‘Blind Sheikh’ Trade Center bomber Omar Abdel-Rahman dies in prison
He was convicted of bombing the World Trade Center in 1993
The "Blind Sheikh" Omar Abdel-Rahman has died in prison aged 78, according to US officials.
His son, Ammar, said he had been phoned by a US representative to say his father had died in prison in South Carolina.
The Egyptian leader was convicted of bombing the World Trade Center in New York in 1993 and sentenced to life in prison in 1996 at the age of 55.
He was one of six suspects in that car-bomb attack which killed six people and injured about 1,000 others.
The blind cleric was the spiritual leader of Islamic group Al-Gama Al-Islamiyya, which was suspected to be behind attacks such as the 1997 massacre that killed 62 people in Luxor, Egypt.
He also plotted to blow up the Holland Lincoln tunnels as well as other New York landmarks, like the United Nations and the New York headquarters of the FBI.
He was also involved in an assassination bid against Egyptian President Hosni Mubarak.
In the 1990s, he pled not guilty to accusations that he, along with 15 other suspects, had been conspiring to "wage a war of urban terrorism against the United States".
At his sentencing he gave a statement that lasted over an hour and encouraged his followers to stand up to "infidel" America.

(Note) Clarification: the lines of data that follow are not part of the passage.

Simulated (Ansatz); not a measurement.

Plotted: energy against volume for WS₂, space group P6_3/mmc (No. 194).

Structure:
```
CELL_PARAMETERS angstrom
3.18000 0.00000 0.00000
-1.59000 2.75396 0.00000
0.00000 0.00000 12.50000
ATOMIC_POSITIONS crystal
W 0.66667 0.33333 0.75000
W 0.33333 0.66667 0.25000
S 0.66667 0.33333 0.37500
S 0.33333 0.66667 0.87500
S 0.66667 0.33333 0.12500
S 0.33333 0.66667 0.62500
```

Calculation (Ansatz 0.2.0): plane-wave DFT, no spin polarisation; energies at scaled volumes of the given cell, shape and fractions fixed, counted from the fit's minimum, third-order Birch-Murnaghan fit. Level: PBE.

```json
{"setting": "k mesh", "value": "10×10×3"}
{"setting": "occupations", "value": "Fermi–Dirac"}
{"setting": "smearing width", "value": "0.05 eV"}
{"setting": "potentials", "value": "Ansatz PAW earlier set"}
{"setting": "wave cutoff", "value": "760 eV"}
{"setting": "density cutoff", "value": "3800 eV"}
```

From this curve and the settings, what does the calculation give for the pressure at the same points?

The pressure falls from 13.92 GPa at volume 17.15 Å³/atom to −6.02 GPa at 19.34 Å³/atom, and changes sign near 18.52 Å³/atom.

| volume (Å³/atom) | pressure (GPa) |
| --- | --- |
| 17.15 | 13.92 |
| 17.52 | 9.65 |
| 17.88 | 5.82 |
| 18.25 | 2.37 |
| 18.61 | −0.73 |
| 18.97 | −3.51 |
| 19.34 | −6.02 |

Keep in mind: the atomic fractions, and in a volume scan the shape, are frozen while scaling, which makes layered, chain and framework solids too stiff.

"America will go and be withered and this civilization will be destroyed," Abdel-Rahman said. "Nothing will remain. We will not kneel."
"The prosecution wants that we should kneel and be subservient to America and obey America," he added, "but we do not kneel to anyone, except to God."
Five years after he was sent to prison, terrorists from Saudi Arabia came to the US, learnt how to fly planes and bombed the Twin Towers again, killing more than 2,000 people.